There is a grain of truth in the charges of protectionism, particularly when the Chinese government acts to put the force of law behind its national standards.

ILLUSTRATION: ERIC BOWMAN
As we will show, China is nothing like a monopoly, nor are its policies monolithic. But first, we need to explain the standards themselves and how China is using them to shake up markets throughout Asia, Europe, and the Americas.

No other example better illustrates the world's reaction to China's recent forays into the standards world than WAPI, its proposal for Wi-Fi security. This initiative has sparked volley after volley of action, reaction, and confrontation that has strained the necks of many observers.

Chinese manufacturers developed WAPI in 2003 to address security weaknesses in the original IEEE 802.11 protocols, on which Wi-Fi is based. The weaknesses allowed almost any savvy individual within range to read data packets out of the air. In 2000, the IEEE had begun developing more reliable encryption methods. A new protocol, 802.11i, would eventually be approved in 2004.

In November 2003 the Chinese government announced that its WAPI protocol would have to be included in all Wi-Fi products in China by June 2004, and that all such products would be reviewed for compliance. Many international companies—particularly those that are members of the Wi-Fi Alliance, a global industry consortium—reacted to the news with dismay, as they believed that the review and approval process would be biased in favor of domestic Chinese companies. The authorities might, for instance, wave Chinese products through while nit-picking foreign ones, or tell Chinese firms what they need to do to pass inspection, while making foreigners learn the lesson by trial and error.

In fact, the Chinese authorities declared the necessary WAPI algorithms secret, and provided them to just a select few Chinese companies, meaning that only those so blessed could then license the new technology (or not) and control the market by fiat. Such crude favoritism harked back to China's old planned economy, and it wouldn't wash with trade partners. Eventually, through bilateral U.S.–China negotiations, the Chinese agreed in April 2004 to "postpone indefinitely" their WAPI compliance requirements.

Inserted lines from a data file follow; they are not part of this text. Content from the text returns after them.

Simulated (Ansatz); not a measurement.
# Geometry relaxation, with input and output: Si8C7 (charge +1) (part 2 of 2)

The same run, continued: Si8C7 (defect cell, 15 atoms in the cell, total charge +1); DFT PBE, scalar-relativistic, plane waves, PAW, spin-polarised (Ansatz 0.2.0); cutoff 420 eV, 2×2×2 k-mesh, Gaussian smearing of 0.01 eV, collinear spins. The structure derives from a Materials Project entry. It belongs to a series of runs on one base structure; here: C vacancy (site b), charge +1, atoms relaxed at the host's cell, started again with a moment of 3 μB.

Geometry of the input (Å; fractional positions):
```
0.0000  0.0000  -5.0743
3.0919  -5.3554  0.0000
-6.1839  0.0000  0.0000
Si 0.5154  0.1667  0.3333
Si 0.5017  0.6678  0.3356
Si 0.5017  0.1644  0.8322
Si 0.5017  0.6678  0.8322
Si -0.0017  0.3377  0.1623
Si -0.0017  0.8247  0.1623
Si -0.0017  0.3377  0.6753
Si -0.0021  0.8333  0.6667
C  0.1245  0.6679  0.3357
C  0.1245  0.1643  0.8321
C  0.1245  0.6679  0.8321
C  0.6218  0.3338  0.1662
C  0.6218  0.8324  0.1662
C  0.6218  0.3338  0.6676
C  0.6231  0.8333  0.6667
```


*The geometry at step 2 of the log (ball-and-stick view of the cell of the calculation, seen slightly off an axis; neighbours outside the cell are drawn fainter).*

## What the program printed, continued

Nonetheless, by February 2005, the WAPI dispute had heated up again. A delegation of representatives from China went to Germany to discuss the status of several competing standards for wireless Internet communications, including IEEE 802.11i. The meeting was organized by the International Organization for Standardization (ISO), in Geneva. The Chinese delegates had hoped that WAPI would be fast-tracked for approval, as 802.11i had been. However, after two days of contentious negotiations, the Chinese walked out, claiming that the ISO had treated them unfairly.

At the time, the Chinese press was rife with reports that the ISO had favored rival groups to stymie China's economic development. Some reports even stated that WAPI would be implemented immediately in China. As it turned out, that didn't happen, and it appears that the ISO incident in Germany might in fact have been a political move by a faction in China that wished to change the government's decision to postpone WAPI's implementation. At press time, the postponement is still the status quo.